One of the biggest cases of human trafficking in our area ends Monday with a sentencing in federal court.
Dozens of women and girls from the most desperate of circumstances were lured into sex work by a Topeka man, according to the FBI.
The ring was being partially run out of night club in Lawrence, Kansas.
“I think that most people don’t believe it’s happening in our smaller areas. They think it’s just a big city problem and it’s actually found everywhere,” says FBI Special Agent Amy Ramsey, who supervises the human trafficking squad in the Kansas City field office.
The numbers are disturbing.
The National Human Trafficking Hotline, which works with federal and local law enforcement, says so far this year almost 4,500 cases of trafficking have been reported.
That number has steadily risen since 2012.
That’s also true in Kansas, where cases have doubled in the last five years, reaching 54 in 2016. In Missouri there were 48 cases in 2012. Last year, that number jumped to 135.
Traffickers go where they can find the most vulnerable. “So people who are down and out. Maybe they are looking for housing. People who are just in a bad spot, who can be easily coerced and can be talked into something like that,” says Ramsey. “There are promises of shelter, food clothing, help with their children. Usually the promises are just in the beginning and quickly fade away.”

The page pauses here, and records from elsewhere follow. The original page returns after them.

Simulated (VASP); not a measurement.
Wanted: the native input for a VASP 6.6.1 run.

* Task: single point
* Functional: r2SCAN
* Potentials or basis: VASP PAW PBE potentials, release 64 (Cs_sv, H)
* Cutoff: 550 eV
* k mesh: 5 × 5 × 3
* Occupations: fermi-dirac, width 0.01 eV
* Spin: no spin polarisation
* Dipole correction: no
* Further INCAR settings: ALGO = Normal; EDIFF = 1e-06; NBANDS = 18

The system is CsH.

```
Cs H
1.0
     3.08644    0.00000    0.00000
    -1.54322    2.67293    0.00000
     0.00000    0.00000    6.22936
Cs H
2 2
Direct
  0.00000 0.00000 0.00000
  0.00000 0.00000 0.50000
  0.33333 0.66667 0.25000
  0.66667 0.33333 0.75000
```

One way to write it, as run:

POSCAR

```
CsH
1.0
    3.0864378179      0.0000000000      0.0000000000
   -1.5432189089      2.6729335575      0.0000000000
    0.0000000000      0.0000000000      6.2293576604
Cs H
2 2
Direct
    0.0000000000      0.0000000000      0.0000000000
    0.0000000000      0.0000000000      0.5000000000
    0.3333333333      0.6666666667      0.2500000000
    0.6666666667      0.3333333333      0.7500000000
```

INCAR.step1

That’s exactly how Frank Boswell operated, the government says.
"Members of the organization identified single mothers, females with drug problems, or females living his shelters," says the plea deal the U.S. Attorney's office filed with the court. "For example, TW, a single mother, was living in a homeless shelter. The defendant (Boswell) told TW that he would take care of her if she worked for him."
In October 2015, a federal grand jury indicted Boswell and six others on nine counts of human trafficking. Boswell acted as the "'pimp,' 'mac,' or the leader of a prostitution organization," the indictment charged. "At various times, Boswell had ownership interest in different businesses, including Club Magic, a night club in Lawrence, Kansas, and Magic Lawn Care, a lawn care business in Topeka, Kansas."
Boswell is scheduled to be sentenced Monday afternoon after pleading guilty to one count to human trafficking. The man who managed Club Magic, Sean Hall, pleaded guilty last June to one count of conspiracy but he has yet to be sentenced.
Club Magic operated near 24th and Alabama in Lawrence, right behind a McDonalds drive-thru. The club is closed now. Few knew that a huge human trafficking ring was being run partly out of this building.
The government says Boswell and his fellow defendants traveled to homeless shelters and churches in Nebraska, Iowa, Arkansas, Tennessee and Missouri to recruit women and juveniles into his sex ring.
The whole case started when the Topeka Police Department's narcotics unit was doing a prostitution sting at a motel in 2010.
“Often times prostitution and drug activity go hand-in-hand,” says Topeka Police spokeswoman Lt. Colleen Stuart.
She says detectives would call up women advertising on the notorious Backpage.com.
Frank Boswell wasn’t even on their radar when the sting began. "So that name came up, (and then) more investigation into what’s this all about, how deep does it go, how wide does it go?” Stuart says.
So wide, she says, that they turned it over to the FBI who traced it to Boswell's Club Magic where he performed and recorded under the name Benafyshal (pronounced beneficial.)
The lyrics from Boswell’s song “U Can Get It” are about the kind of glamorous and lucrative life Boswell promised he could provide to women selling sex.
The video was shot in Club Magic with Boswell holding a handful of money.
There was nothing small about the trafficking operation or the club. Even Tech N9ne, Kansas City’s most famous rapper, shows up in a Club Magic video. To be clear, nobody says Tech N9ne is part of any criminal activity but here he is with Boswell.
“Yo, this is the one they call Tech N9ne and I’m in the backroom somewhere with my homeboy Franko," Tech N9ne says in a YouTube video promoting Club Magic. "If y’all wanna know what backroom we in, we in Club Magic baby. You know what I’m saying, baby, in Lawrence, Kansas. When I’m here, this is where I come."
A spokesman for Tech N9ne says neither the artist nor his company had a comment on the video or the case.
The club is closed, Boswell faces up to 63 months in prison and, the FBI says, the case isn’t over yet.